Cluster Hat

Setting up a 8086.net Cluster Hat purchased from Pimaroni

Hardware Setup

The Hardware set up is very simple.

The kit comes with:

  • 1 x ClusterHAT PCB
  • 4 x 12mm standoffs
  • 8 x screws
  • 4 x stick on feet
  • 1 x USB cable
  • First (making sure no power is connected to anything) attach the four standoffs with four of the screws to the Raspberry Pi 3.

    Second plug the USB cable in and thread it over the Pi the top of the pi coming out at the opposite end.

    Third Place the cluster hat on top of the Pi 3 and make sure it is firmly seated on the GPIO headers.

    Fourth user the four remaining screws to screw the cluster hat to the standoffs.

    Fifth connect the threaded usb cable to to the cluster hat.

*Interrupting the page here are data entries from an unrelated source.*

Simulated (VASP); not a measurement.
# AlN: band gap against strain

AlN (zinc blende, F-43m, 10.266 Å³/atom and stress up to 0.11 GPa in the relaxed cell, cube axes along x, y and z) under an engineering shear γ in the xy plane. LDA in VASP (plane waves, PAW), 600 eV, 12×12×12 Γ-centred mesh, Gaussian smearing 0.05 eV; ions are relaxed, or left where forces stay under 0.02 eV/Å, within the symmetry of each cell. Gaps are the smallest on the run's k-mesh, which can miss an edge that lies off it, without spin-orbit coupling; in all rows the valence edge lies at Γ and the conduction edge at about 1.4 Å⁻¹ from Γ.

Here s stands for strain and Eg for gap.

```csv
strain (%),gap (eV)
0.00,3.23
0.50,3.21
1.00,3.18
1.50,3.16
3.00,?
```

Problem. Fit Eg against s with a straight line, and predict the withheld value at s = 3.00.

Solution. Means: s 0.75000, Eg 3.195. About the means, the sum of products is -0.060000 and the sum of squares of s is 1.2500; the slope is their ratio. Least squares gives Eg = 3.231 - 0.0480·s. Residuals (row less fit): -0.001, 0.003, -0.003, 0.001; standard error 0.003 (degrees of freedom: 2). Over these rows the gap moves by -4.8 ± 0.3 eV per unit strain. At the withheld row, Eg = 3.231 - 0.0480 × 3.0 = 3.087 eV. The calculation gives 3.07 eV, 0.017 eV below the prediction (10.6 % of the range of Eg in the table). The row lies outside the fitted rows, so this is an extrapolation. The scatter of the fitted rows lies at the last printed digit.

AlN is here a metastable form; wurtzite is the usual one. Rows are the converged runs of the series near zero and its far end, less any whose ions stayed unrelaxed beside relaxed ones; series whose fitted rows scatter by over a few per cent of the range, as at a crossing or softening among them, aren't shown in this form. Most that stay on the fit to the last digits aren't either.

    Sixth plug in your four Pi Zeros firmly to the cluster hat.

    Notes on power supply: I initially used a 2.5A supply but this was soon apparent to be lacking in power for this set up, so upgraded to a 5A supply. I am not sure that going beyond 5A would be safe or advisable.

    As a final step, inset the SD cards with the downloaded images. I chose the CNAT versions for ease of set up. In addition I connected a 1TB USB disk to the Pi 3 controller to be a shared file system for the cluster.

    You can get the images from here: ClusterCtrl Setup Software

    Controller Setup

    Next we will set up the software on the Pi 3 controller.

    Download the Clusterhat imaged from ClusterCtrl Setup Software page. Chooses the CNAT version for ease of set up.

    Boot up Pi, set password and localisation.

    Set the controller pi hostname to pi0 to be inline with the naming schema we are going to use

    sudo hostname pi0
    sudo vi /etc/hostname # change the hostname in this file
    sudo vi /etc/hosts # change ‘controller’ to pi0
    	

    Generate SSH key:

    ssh-keygen -t rsa -b 4096
    cat ~/.ssh/id_rsa.pub
    	

    Set up ssh names in ~/.ssh/config

    Host p1

  • Hostname 172.19.181.1
  • User pi
  • Host p2

  • Hostname 172.19.181.2
  • User pi
  • Host p3

  • Hostname 172.19.181.3
  • User pi
  • Host p4

  • Hostname 172.19.181.4
  • User pi
  • Next we set up a usb disk for shared data.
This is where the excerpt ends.